UBC Farm

Photo by Tracey Kusiewicz

Amy Frye toodles the campus delivering UBC Farm free-range eggs to Agora and Sprouts, student-run organic cafés/stores. The golden-yoked jumbos don’t last. Students snap them up. Café cooks crack them into dark-chocolate brownie mix and cookie dough. Mid-winter, eggs are the Farm’s only harvest and most get sold on campus.

From June through late October, though, city folk flock to UBC Farm for as many as 250 varieties of just-picked vegetables, herbs, flowers and small fruits. The Farm, occupying 24 hectares on the south campus, is bound by forest that acts as a wind buffer and natural eco-system. The land is the city of Vancouver’s only working farm. “It is not a garden,” Amy firmly points out.

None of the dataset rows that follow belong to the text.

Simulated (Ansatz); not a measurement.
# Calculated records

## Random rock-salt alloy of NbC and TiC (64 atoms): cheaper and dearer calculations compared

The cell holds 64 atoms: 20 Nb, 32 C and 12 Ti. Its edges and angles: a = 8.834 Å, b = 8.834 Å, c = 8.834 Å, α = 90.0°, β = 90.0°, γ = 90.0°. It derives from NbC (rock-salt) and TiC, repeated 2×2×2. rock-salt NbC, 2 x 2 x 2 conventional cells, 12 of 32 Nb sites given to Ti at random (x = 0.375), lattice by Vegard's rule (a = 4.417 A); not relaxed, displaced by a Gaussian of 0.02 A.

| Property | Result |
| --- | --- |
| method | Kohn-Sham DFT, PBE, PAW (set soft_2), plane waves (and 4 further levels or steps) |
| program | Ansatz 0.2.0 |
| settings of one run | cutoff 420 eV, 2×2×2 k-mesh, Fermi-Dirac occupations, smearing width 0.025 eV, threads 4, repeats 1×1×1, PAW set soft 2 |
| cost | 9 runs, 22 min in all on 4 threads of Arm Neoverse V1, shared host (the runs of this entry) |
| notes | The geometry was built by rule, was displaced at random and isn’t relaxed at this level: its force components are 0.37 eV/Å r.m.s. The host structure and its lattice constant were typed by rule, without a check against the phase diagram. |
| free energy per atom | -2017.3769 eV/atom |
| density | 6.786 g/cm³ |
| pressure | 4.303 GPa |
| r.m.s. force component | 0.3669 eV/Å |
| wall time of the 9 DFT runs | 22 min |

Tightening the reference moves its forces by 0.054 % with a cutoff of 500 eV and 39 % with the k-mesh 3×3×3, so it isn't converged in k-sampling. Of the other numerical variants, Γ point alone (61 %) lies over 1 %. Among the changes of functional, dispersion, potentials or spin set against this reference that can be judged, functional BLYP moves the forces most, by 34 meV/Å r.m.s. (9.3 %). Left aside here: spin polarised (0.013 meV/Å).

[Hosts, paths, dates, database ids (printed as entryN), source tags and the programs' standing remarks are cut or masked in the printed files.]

Amy Frye is the Farm’s market coordinator, born and raised in Minnesota (near her grandparents’ farm) with a master’s degree in Resource Management/Environmental Studies. The twenty-something TA also teaches a course called Land, Food, and Community. Amy, along with other farm staff, diverse faculties and the wider community, are as busy as the farm’s bees promoting the seed-to-plate experience—planning, planting, educating, conducting school tours and program coordinating. For example, engineering students constructed “speed bumps”—irrigation pipes that won’t burst when run over by a truck. And Stacy Friedman (Faculty of Education) organizes the kids’ summer camp (FarmWonders) and Landed Learning intergenerational programs. Each year, full-time farm employee Elaine Spearing shows 10 apprenticing farmers the lay of the land. Gary King of Hazelmere Organic Farm, supplier of produce to, and friend of, John Bishop, heads up a steering committee that assists and advises staff on organic farming. It’s not uncommon to find Bishop, the crew from Cru, Provençal, Sage Bistro and other eco-conscious restaurateurs milling about on market day.

Over the last months, the whole lot have been lobbying to prevent UBC Farm from becoming a housing development. The joint effort to save the farm looks promising—Vancouver Feast of Fields was recently OKed for autumn 2009.

Maybe it is possible to put all your eggs in one basket.